Here is a plan for leaving late Friday, and directions:

The first ferry from Seattle to Bainbridge is at 6:20 am. This will get you to the trailhead at Oil City (no oil, no city, and really beautiful rain forest!) about 9:30 am. If you take this ferry you most folks will already be at the Beach so go ahead and hike in.

Another option, is to take the ferry over on Friday afternoon to Bainbridge and drive to Port Angeles. From there it is 57 miles to Forks. For camping drive to the Hungry Bear Campground, about 13 miles before Forks. It is a Department of Natural Resources Campground. It is free, with outhouses, but no water. The Hungry Bear Café is right next door. We have camped there many times.

Forks is only 13 miles away from the Hungry Bear, and they have a Thriftway with everything you forgot, plus Latte’s etc. The Visitor and Transit Center and NPS Information Center is almost across the street. If you have not registered with me in advance, stop in and sign the form, and/or pickup a bear canister if you need one.

From the Info center drive about 14 miles south on 101. You’ll pass a turnoff to the left for the Upper Hoh Road (the trailhead for Mount Olympus). Another 1.1 miles look for the sign for Cottonwood Recreation Area, and the Oil City Road. Turn right on the Oil City Road. If you find yourself crossing the Hoh River, turn around, you missed the right hand turn.

Drive 10 miles down the Oil City Road to the end of the road and the National Park Service Oil City Trailhead. There is an outhouse there, but no water. Park where you can.

Doerte and I will arrive about 8:45 am and hope to see everyone by 9 am. I have a black Toyota PU with a black camper and Grand Canyon bumper sticker on the back.

If you’re late, that’s okay, just hike on in. You’ll see us at the beach, or after 10, we’ll be around at Jefferson Cove.

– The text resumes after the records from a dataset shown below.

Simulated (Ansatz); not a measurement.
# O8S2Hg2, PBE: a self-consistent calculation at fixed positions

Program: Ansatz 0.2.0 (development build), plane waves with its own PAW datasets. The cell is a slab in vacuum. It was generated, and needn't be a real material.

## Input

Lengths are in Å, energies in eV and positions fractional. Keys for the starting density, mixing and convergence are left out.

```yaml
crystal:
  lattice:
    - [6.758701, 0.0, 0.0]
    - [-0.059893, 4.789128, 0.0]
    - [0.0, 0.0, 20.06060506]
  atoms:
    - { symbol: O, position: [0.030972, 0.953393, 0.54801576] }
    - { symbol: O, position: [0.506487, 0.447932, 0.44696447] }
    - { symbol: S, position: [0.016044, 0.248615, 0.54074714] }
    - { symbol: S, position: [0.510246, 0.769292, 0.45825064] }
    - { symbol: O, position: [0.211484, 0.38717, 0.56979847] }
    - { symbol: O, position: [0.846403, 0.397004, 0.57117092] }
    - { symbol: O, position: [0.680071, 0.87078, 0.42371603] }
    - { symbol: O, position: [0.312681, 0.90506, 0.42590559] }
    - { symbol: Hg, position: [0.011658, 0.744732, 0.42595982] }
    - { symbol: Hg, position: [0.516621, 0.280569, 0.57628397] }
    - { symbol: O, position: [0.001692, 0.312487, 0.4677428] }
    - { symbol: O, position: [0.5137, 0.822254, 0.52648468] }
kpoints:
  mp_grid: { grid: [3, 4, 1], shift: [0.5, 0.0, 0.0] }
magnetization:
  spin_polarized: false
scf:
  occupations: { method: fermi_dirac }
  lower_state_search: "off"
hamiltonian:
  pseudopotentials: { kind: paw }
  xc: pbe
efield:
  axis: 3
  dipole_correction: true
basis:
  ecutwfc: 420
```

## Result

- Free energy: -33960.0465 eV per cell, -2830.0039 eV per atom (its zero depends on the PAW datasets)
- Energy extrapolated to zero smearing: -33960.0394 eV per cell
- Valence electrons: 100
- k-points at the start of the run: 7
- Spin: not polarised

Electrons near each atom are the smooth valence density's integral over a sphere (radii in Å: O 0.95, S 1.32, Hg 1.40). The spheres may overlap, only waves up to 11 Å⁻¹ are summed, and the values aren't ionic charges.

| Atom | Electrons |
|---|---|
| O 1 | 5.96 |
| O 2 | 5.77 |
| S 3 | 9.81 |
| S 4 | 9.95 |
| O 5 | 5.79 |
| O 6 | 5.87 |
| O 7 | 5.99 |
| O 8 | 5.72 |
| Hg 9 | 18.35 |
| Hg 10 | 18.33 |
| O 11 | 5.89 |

It is about a mile to the beach where the Hoh River drains into the Pacific Ocean, and another mile in to Jefferson Cove.

If the weather is good, we’ll camp at the North end of the beach. It is a good sandy group camp where we’ll have good views of the waves and Ocean. (If the weather is marginal we’ll camp in the sheltered driftwood a bit farther south for protection from the wind) At either camp, we’ll have a nice fire.

Water. There is a permanent stream just before the Hoh Beach that can be filtered. Since the hike to camp is only about a mile, bring plenty of water. There is no outhouse at the beach, so we’ll have to use backcountry procedure and bury our waste 6 inches deep above the beach.

Low tide is about 1 pm so we have most of the day from 10 am to 5 pm that we can spend around the Diamond Head. This headland is not passable at high tide, so we’ll all need to be back by 5 pm.

Those that wish to stay close to camp can work the area of Hoh Beach. Others, can hike the rocks and cobbles around Diamond Head and cleanup the beach of Jefferson Cove. It is a little over a mile long, composed of nice sand at low tide, and has a nice collection of floats, buoys, rope, styrofoam, etc for us to gather and place in a cache site at the north end of Jefferson Cove, near the overland ladder.

I know I talked about a camp 5 miles in, North of the Hoh Head, but Doerte and I took a look and there is very little camping opportunities there, and a tough scramble to the low tide beach. There is, however, plenty to do there, even for a large party for a few days. If anyone wants to hike over for the day, and cleanup for a couple of hours, and look at the tide pools, that would be okay. But I think Jefferson Cove will keep most of us all busy for the day.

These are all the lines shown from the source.